Oprah Winfrey pays homage to civil rights icon while visiting Alabama
Winfrey gave Recy Taylor a nod in her Golden Globes speech.
— -- Oprah Winfrey sent a group of Alabama residents into a frenzy on Tuesday when she made a surprise visit to the gravesite of Recy Taylor, the civil rights icon she spoke about in an emotional Golden Globes speech earlier month.
Winfrey, who was in Alabama for a “60 Minutes” assignment, said she ended up at the gravesite in Abbeville, Alabama, by chance.
“I don’t believe in coincidences, but if I did this would be a powerful one,” Winfrey said in an Instagram post. “I end up in the town of Abbeville where #RecyTaylor suffered injustice, endured and recently died.
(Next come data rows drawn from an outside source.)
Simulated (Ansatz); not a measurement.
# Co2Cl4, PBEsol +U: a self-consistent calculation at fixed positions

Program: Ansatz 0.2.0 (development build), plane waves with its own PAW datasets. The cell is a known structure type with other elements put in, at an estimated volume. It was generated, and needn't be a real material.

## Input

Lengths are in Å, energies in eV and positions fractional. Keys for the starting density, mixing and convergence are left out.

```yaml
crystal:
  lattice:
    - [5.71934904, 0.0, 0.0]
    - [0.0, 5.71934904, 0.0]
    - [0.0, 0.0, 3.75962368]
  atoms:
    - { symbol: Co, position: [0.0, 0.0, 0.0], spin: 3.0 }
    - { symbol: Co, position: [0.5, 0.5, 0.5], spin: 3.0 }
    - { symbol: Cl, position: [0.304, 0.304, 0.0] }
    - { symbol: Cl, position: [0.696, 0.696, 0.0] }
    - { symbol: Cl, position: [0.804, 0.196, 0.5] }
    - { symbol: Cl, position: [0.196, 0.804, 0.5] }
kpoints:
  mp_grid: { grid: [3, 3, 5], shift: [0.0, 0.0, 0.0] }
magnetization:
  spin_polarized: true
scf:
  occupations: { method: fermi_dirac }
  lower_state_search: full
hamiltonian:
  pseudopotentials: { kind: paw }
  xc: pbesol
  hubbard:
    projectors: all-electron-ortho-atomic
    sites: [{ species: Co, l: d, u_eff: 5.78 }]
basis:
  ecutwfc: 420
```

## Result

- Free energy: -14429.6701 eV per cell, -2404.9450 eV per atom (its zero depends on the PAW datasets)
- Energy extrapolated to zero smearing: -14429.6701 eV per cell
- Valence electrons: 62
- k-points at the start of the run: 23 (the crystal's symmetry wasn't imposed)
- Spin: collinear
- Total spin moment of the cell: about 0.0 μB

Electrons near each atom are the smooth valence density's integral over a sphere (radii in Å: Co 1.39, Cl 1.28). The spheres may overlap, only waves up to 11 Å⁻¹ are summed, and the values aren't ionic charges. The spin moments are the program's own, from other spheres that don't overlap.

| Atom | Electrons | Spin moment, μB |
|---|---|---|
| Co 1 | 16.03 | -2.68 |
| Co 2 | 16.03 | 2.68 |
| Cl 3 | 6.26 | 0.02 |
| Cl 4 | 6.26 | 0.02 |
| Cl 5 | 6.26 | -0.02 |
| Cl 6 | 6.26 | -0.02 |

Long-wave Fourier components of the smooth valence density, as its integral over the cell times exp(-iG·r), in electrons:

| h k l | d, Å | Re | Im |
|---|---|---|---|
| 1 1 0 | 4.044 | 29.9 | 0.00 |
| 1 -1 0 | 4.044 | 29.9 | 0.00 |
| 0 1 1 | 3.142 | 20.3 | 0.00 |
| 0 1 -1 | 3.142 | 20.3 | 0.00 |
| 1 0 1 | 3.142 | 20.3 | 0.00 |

“To be able to visit her grave so soon after 'speaking her name,' sharing her story, a woman I never knew. Feels like love,” she added in the post, which amassed more than 114,000 "likes" in about four hours.
The unexpected visit created a buzz in areas near Abbeville, which is about 100 miles southeast of Montgomery. One resident told local reporters that he noticed the media mogul's black SUV as he was driving and made a U-turn in hopes of getting a glimpse of her.
“Yep, I made a U-turn,” Antonio Coleman, of nearby Dothan, Alabama, told a local newspaper the Dothan Eagle on Tuesday.
“I stuck my head out and looked,” he added. “I can imagine how I must have looked, but I saw her in the back talking on the phone.”
Taylor, a black woman who was brutally raped by six white men in 1944, spent much of her life fighting for justice, but the accused men were never prosecuted. She died on Dec. 28, 2017, at the age of 97.
Winfrey highlighted Taylor’s story while accepting the Cecil B. DeMille Award for lifetime achievement at the Golden Globes on Jan. 7.
"She lived as we all have lived too many years in a culture broken by brutally powerful men,” Winfrey said at the awards show, referring to Taylor. “For too long, women have not been heard or believed if they dare speak the truth to the power of those men. But their time is up. Their time is up. Their time is up.
"And I just hope -- I just hope that Recy Taylor died knowing that her truth, like the truth of so many other women who were tormented in those years, and even now tormented, goes marching on," she added.